Monday, April 23, 2018

Quadrant Voting Vs Gerrymandering

Gerrymandering is a complex issue.   We want to let communities vote without outside interference, allowing, for example, a hispanic community to elect a hispanic representative, despite being surrounded by non-hispanic people.  But we don't want one political party to use it to prevent subsections of people from having a voice in politics.


So here is a radical, new version of democracy to consider.  I call it Quadrant voting.

Basically, we group districts into sets of three to five contiguous quadrants, with a requirement of each state having no more than 3 quadrants having less than or more than 4 districts.  All votes are done over an entire quadrant, for the party, not the candidates.  

In the primary elections, the parties members select the four (or 5 if the quadrant has 5 congressmen), best vote getters, and they rank them from least to most popular.

Say your quadrant (like most) was entitled to 4 congressmen and the GOP had six nominees in the primary.  They would end up with the 4 highest vote getters being listed in the general, for example: #1 Smith (most votes), #2 Johnson,  #3 Rodriguez and 4 Peterson.

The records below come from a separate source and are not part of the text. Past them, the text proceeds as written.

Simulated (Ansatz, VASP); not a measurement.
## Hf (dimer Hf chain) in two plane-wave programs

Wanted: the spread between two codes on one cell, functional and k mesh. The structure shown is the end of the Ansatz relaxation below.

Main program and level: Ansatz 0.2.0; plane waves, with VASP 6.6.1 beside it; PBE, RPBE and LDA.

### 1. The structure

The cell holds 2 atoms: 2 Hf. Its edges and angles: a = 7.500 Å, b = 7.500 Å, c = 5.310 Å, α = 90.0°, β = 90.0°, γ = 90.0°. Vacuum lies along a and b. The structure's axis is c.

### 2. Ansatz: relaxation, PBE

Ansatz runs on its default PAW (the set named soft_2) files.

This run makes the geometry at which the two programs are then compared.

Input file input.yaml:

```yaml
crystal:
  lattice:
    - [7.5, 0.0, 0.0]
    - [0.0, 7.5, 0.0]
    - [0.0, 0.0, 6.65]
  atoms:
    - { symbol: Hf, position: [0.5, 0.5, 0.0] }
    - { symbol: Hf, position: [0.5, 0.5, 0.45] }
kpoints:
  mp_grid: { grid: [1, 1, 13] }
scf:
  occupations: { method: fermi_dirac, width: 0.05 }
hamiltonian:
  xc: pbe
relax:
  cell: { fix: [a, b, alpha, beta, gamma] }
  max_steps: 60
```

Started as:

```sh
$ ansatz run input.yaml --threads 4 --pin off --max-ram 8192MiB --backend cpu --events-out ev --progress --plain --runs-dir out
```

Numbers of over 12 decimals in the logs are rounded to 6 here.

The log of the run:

When the General election is held, you vote for the party, not the man, and you get just a single vote for the entire quadrant.   In a 4 district quadrant, if your party wins 21% of the vote, you get one congressmen, 42% you get two, 63% you get 3, 84% you get four congressmen.  (Three District, the numbers are 26%, 52% and 78%. Five District quadrant use 17%, 34%, 51%, 68%, and 85%).  So Peterson only gets elected if the GOP gets 84% of the quadrant's vote. 

Given our current system, most of the time the quadrants would be fighting to get to 63% for the third vote.

Note that this makes the primary more important.  The quadrant system basically ensures that the congressional make up will match the state's make up, and that party's best vote getter will always stay in power - it's only their secondary people that get kicked out.   It's really hard kick someone out of power if their own party likes them.

Moreover, it ensures that communities can elect someone that represents them.  Have a city that's 30% black, 30% Hispanic, and 40% white?   You are going to get one at least one black, one Hispanic and one white congressmen.  Only the last one is up for debate.

More importantly, gerrymandering is now meaningless.  Make one quadrant 90% black, you just gave them four congressmen and less than 6% wasted votes.  Make your own quadrant 63% Republican, your opponent still gets one out of 4 congressmen - two if your party does something stupid and loses some of the expected vote.

Basically, much fewer votes get wasted.

It would make minor changes more important for the general vote count.

The downside is you are voting for the party, not the man.  People at the center of big scandals would still get elected if they were more popular inside their own party - it would be their less popular associates that pay the price, rather than them.

Effectively, this Roy Moore would win, but it would also mean that they would have a lot less power. And his own party would be very very upset with him for losing them votes.

It would also mean that a lot more states would be much closer to 50-50.